There is something that Facebook has that most of the other companies carrying out cutting edge research in the field of Artificial Intelligence Deep Learning don’t. This immediately gives Facebook an edge and it is an access to billions of images on their social photo sharing service – Instagram.
It was presented by Facebook at F8, the annual developer conference of Facebook, the information regarding how they are using billions of photos shared publicly by users on Instagram, which have been commented with related hashtags, to help their deep-learning models learn. Support of multitude of Graphics Processing Units aka GPUs was taken to analyze the data, which in the end provided the models that surpassed the standards of the industry. The top end models among these managed to achieve accuracy levels of 85.4 on image database ImageNet.
As there is no standard process of putting up hashtags on photos, the major problem encountered by Facebook was in identifying relevant information from the multitude of images. The most exhaustive of the tests made use of 3.5 billion images and concerned 17000 hashtags. At this large a scale, as it was not possible to personally supervise and filter the data, the company had to develop techniques to scrub the data received from users.
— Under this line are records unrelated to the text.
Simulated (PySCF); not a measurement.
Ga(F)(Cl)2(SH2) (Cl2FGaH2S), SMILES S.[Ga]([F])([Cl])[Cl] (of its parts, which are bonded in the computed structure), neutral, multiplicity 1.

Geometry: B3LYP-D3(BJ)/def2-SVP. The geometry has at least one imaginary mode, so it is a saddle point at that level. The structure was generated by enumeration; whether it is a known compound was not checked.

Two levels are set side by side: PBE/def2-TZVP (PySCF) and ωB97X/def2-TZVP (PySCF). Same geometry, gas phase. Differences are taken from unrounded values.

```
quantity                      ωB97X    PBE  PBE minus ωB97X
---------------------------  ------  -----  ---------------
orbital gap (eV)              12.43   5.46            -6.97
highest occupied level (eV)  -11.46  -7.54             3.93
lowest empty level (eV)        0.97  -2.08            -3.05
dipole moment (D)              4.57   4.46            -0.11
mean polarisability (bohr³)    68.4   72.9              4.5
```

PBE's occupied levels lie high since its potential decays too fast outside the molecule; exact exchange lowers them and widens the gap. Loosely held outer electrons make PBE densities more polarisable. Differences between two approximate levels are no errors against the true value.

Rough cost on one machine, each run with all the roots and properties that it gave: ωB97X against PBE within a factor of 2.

One of the starting phases of research, also termed as pre-training research was intended to discover concerned hashtags, finding hashtags carrying similar meaning and teaching the algorithm to give priority to some particular hashtags over generic ones. This research has culminated in what is being termed by team as large-scale hashtag prediction model.
It is important to highlight here that these models and the research is intended to image recognition for objects. It is not being used to predict specific interests of users or identifying what makes some images better than others.